Ever wonder how auto dealers can afford to advertise loans with APRs as low as 0%? You’re about to uncover the truth about auto loans arranged by dealers and other facts your dealer doesn’t want you to know.
The low APRs dealers advertise usually come with bigger down payments. And it usually means you are limited to the on-site stock the dealership wants to move, which means you may not get the car you want with the options you want. Alternatively, you could end up paying up to 20 percent more for options you don’t need. Finally, consider the pre-payment penalties that come along with it. These are the most important factors to look for when reading the fine print.

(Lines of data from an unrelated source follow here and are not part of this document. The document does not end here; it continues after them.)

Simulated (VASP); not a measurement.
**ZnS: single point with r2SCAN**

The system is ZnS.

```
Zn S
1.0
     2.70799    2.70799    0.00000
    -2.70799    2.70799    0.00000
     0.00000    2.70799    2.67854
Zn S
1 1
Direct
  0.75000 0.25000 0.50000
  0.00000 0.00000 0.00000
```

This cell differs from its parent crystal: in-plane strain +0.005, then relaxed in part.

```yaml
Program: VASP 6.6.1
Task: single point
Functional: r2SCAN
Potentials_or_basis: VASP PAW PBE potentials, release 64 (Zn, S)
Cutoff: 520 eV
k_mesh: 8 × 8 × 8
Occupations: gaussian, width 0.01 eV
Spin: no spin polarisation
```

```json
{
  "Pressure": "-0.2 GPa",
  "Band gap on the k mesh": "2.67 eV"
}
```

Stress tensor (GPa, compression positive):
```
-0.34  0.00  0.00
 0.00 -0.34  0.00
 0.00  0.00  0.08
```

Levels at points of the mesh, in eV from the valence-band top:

Read the fine print carefully.
Since the dealer wants to get rid of the car, you might think they’d give you a good financing deal in order to profit from the sale itself. While this may be the case, consider that the dealership’s finance manager’s sole purpose is to see to it that you walk out of that dealership with the highest monthly payment possible. This person will be presented to you as someone who will arrange a car loan for you at the lowest rate possible. They are not looking out for your well-being. Even if you’re paying cash or arranging your own financing, you still have to sit down with the finance manager because he’s the one who does the paperwork and title papers associated with your purchase.
If you are paying cash or have arranged your own financing, the finance manager will still try to talk you out of it by telling you all the so-called advantages of letting him arrange the car loan for you. He’ll use computer programs and charts designed to convince you.
Why? Because the dealership and, consequently, the finance manager, who works on a commission, have a very lucrative department. It’s called financing.
Auto dealers profit in four ways:
- The financing itself. The banks will pay a certain percentage of the amount financed to the dealership. The higher the interest rate the dealer can talk you into, the higher the commission.
- Extended warranties. There are many different warranty companies and many different levels of coverage available. Most dealers mark up the price anywhere from $400 to $2,000.
- Credit Insurance. Dealers earn about 50 percent of the insurance premium on your coverage.
- The finance manager will try to sell you a variety of products. Everything from rustproofing and paint sealant to window etching and alarm systems. All these items will carry a huge markup.
Finance any of these items into your loan and your monthly payment goes up. It’s like the car dealer gets a double commission when you finance your car, warranty, and insurance coverage with them.
Is there a way around auto dealer loans?
Sure. Arrange your financing before going to the dealer. Surveys show that credit unions offer the best auto loan rates of any financial institution, and, if you’re a United Texas CU member, then you’re already way ahead of the game. Contact us or apply for a loan online. Once you’ve been approved, you can shop with peace of mind. If you’ve already financed a vehicle purchase with a car dealership, still contact us or complete an online loan application. Chances are, we can save you money on the loan as well as any additional products you’ve purchased through the dealer.
NEVER negotiate a car deal based on payment. If the salesperson asks you what payment you’d like to have, then tell him or her not to worry about the payment. You want to negotiate a price on the car. A payment that sounds too good could actually mean a longer loan term and higher interest rate.
When negotiating a car deal, don’t let the salesperson know that you have your own financing in place. If you tell your salesperson up front that you have already arranged financing and he relays this information to the sales manager, then they might make the decision to hold out for more profit on the car deal thinking that they’re not going to make anything on the loan.